The Government Digital Service (GDS) is set to be reviewed by public spending watchdog, the National Audit Office (NAO), in order to “examine its achievements and the challenges it faces”.
The review comes as a result of criticism by the NAO over GDS’s role in the Rural Payments Agency IT systems that led to a new digital service for farm subsidies being withdrawn in March 2015.
The NAO also revealed plans to take a fresh look at GDS.The NAO report said: “At this stage, we have not examined how GDS now engages with other government departments to ensure it offers the support needed.
However, the NAO will shortly be undertaking a review of GDS’s achievements and the challenges it faces, looking in particular at whether the centre of government is supporting better use of technology and business transformation in government.
“This recommendation was made in the context of senior management failures arising from the RPA, the Department [for Environment, Food and Rural Affairs] and GDS not working together effectively, and not being able to resolve differences in strategic priorities and visions. No changes have been made to formal processes in response to the recommendation; however, cultural changes are being made that aim to reduce tensions that may arise in the future. GDS is no longer significantly involved in the [RPA] programme.”

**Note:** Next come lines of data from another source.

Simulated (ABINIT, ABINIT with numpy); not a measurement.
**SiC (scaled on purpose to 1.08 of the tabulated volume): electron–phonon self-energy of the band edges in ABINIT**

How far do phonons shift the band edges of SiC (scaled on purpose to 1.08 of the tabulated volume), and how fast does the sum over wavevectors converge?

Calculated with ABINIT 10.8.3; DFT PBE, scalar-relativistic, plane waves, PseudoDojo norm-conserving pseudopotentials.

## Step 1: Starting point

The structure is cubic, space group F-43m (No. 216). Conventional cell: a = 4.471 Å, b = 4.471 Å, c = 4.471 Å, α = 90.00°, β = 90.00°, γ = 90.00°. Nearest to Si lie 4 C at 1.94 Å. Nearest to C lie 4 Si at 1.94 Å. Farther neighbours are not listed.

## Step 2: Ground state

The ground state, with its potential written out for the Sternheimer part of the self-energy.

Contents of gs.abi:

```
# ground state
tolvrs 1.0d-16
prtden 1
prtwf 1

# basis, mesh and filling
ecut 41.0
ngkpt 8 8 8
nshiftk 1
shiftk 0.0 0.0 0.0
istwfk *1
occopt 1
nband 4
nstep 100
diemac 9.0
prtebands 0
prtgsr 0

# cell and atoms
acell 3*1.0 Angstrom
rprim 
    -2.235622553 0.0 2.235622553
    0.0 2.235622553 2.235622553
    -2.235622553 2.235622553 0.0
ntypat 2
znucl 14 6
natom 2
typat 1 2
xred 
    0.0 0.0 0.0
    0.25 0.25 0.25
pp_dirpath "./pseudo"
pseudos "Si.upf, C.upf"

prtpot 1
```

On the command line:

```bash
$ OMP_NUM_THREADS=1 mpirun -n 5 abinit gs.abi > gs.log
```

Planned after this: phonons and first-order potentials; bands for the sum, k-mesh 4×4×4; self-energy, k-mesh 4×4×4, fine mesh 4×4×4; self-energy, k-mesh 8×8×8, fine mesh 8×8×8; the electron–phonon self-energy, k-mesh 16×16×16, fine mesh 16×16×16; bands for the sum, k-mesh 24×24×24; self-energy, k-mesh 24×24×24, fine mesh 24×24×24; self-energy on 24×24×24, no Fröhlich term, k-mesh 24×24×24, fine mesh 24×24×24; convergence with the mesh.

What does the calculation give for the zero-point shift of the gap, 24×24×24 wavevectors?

A previous NAO review into the RPA problems cited “inappropriate behaviour” among senior leaders in GDS and the Rural Payments Agency (RPA) as a major factor.
Costs of the project spiralled from an initial £154m to £215m – 40% over the original budget.
The latest NAO progress report said: “GDS had a significant involvement in the development of the IT systems and we reported previously that it did not provide the support the department needed.
“The RPA has continued developing the IT environment without further significant involvement of GDS. The RPA told us that GDS’s withdrawal from the programme has enabled a change in the implementation approach, including reverting to a more traditional deployment and release cycle rather than the continuous deployment approach that GDS had previously advocated.”
The report added: “The department has told us that its working relationship with GDS has recently been more constructive.”